STEPS IN PLANNING PROCESS
7. Presentation and negotiation
of the budget

Inter-departmental sales

  • Transfer costs of inter-departmental sales

    When multiple departments (modules) are using FullCost, sales to one another create circularity, just as internal sales do.

    Requirements: Tools to link cross-module sales, and to account for circularity with the fewest manual iterations based on an algorithm to forecast the ultimate effect of the cross-module "ripples."

Present budget

  • Prepare and present reports by business unit to client executives

    Prime contracts and subcontracts are aggregated. The cost of each deliverable now represents the total cost to shareholders, fully loaded with its fair share of all indirect costs.

    Budget reports are generated -- both a traditional view of the expense-codes by group and the full cost of each of the various client deliverables, corporate-good activities, and internal ventures.

    Requirements: Budget reporting that amortizes indirect costs, links primes and subs, spreads costs among members of consortia, and portrays the data through a variety of filters.

    Key learning: What is the full cost to shareholders of each product and service?

    The budget is summarized by business unit for review with client executives. They may view it by corporate strategy, by type of product/service, or other filters and summaries to understand what they're getting for a given level of budget. They may analyze "what if" scenarios to consider various levels of funding. Clients decide what they would like to defend in the budget negotiation process.

    Key learning (internal): Clients must buy what we sell (customer focus). Do our clients really want what we're producing? Can we eliminate unneeded activities?

    Key learning (clients): Clients will have to help justify their requests in order to get them funded.
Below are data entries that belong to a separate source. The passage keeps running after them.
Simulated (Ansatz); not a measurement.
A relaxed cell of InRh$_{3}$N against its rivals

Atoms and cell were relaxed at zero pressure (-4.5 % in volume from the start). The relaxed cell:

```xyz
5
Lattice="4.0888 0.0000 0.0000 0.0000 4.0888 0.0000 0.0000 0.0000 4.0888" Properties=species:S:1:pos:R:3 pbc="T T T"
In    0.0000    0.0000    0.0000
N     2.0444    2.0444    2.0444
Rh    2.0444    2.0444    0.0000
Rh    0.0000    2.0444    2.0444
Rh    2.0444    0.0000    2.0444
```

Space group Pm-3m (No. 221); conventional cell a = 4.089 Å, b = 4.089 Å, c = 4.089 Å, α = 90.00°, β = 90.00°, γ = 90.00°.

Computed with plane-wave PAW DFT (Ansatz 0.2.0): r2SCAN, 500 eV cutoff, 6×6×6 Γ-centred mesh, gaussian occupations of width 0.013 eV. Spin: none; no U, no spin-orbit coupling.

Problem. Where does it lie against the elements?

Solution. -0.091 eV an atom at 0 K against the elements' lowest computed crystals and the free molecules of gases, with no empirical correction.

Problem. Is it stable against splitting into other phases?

  • Prepare and present reports to Finance staff, auditors

    Reviews of the budget with Finance and Audit staff build understanding and gain concurrence on its validity prior to the budget decision process.

Negotiate budget

  • Submit budget to enterprise budget decision process

    The budget decision process becomes a business-like negotiation in which clients defend their requests and executives decide what the corporation will and will not buy.

    Key learning: The organization cannot fulfill every client request with a finite budget. Exactly which deliverables will be funded by the approved budget?